Tutorial 2, Advanced Crime Analysis, BSc Security and Crime Science, UCL


Aim of this tutorial

This tutorial will help you consolidate some techniques presented and used earlier in this module about APIs and web-scraping. You will also be able to start working on your own webscraping programme that might be useful for your final project.

Task 1: Geographical variation of public perception on Twitter

Use Twitter’s API to retrieve Tweets about “crime” in these cities: (1) New York City. (2) London, (3) Los Angeles, (4) Austin, Texas, and (5) Dublin.

Store all tweets in a single dataframe with a column identifying the city.

#your code comes here

Task 2: Using YouTube’s API to analyse highly controversial content

Recently, the razor manufacturer Gilette released a video called We Believe: The Best Men Can Be. That video has been extremely controversial and has evoked a number considerably opinioted responses.

Use YouTube’s API to gether information about that video. Note: retrieving all comments will exceed your quota and will take a very long time.

#your code comes here

Task 3: Retrieving the public opinion on that controversial topic.

You might not that some comments below that video are on the boundary of hate speech or even in full-blown aggressive language.

Let’s look at a different source of opinion about that video. This recent opinion article in the Guardian discusses the video.

Try to access the comments made to that video and store them in a dataframe along with a unique identifier.

#your code comes here

Task 4: Recreate the lyrics scraping example with your own artist selection

In this blog you can see stepwise how to scrape data from popular music artists and then access the lyrics of their songs.

(Re-)use the code from the above blog post and re-do their scraping process using your own artist (charts) selection.

#your code comes here

Task 5: Creating a local database of missing persons

The problem of missing persons in the UK is increasingly recognised in academic research. However, to date not curated database exists that researchers can easily download to query the data of people reported missing.

Note that some of the images are from dead persons and might be confrontational to look at.

Your task is to create a local database on your computer of missing females. Use this urlc (https://www.missingpersons.police.uk/en-gb/case-search/9444442) as a starting point and retrieve the (1) gender, (2) age, (3) ethnicity and (4) circumstances details of the first three pages of search results.

#your code comes here

Task 6: Web-scraping for the detection of potentially suspicious items

You can use web-scraping to look for suspicious items on online market places. Let’s take the example of clothing from the “Supreme” brand on gumtree.
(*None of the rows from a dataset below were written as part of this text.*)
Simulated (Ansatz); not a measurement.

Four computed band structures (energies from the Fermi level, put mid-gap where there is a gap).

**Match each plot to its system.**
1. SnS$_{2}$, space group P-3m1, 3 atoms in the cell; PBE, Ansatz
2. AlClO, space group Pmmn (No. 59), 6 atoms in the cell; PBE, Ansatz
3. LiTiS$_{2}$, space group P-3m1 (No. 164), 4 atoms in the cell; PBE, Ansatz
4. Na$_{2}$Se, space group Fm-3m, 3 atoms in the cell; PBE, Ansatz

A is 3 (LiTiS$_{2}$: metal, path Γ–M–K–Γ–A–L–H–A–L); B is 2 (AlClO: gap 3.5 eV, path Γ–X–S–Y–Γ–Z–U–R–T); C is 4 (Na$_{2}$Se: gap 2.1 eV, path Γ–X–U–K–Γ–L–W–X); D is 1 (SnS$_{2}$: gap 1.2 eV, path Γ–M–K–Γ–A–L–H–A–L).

You can access the search results for supreme hoodie here: https://www.gumtree.com/search?featured_filter=false&urgent_filter=false&sort=date&search_scope=false&photos_filter=false&search_category=all&q=supreme+hoodie&tq=%7B%22i%22%3A%22supreme%22%2C%22s%22%3A%22supreme+hoodie%22%2C%22p%22%3A9%2C%22t%22%3A14%7D&search_location=

Your task now is to scrape the (1) price, (2) title, and (3) location of each ad.

#your code comes here

Task 7: Start with your own web-scraping

Choose a website that you want to scrape (e.g. for your final project for this module). In this task, try to understand the structure of that website and how you can retrieve the content you wish to access.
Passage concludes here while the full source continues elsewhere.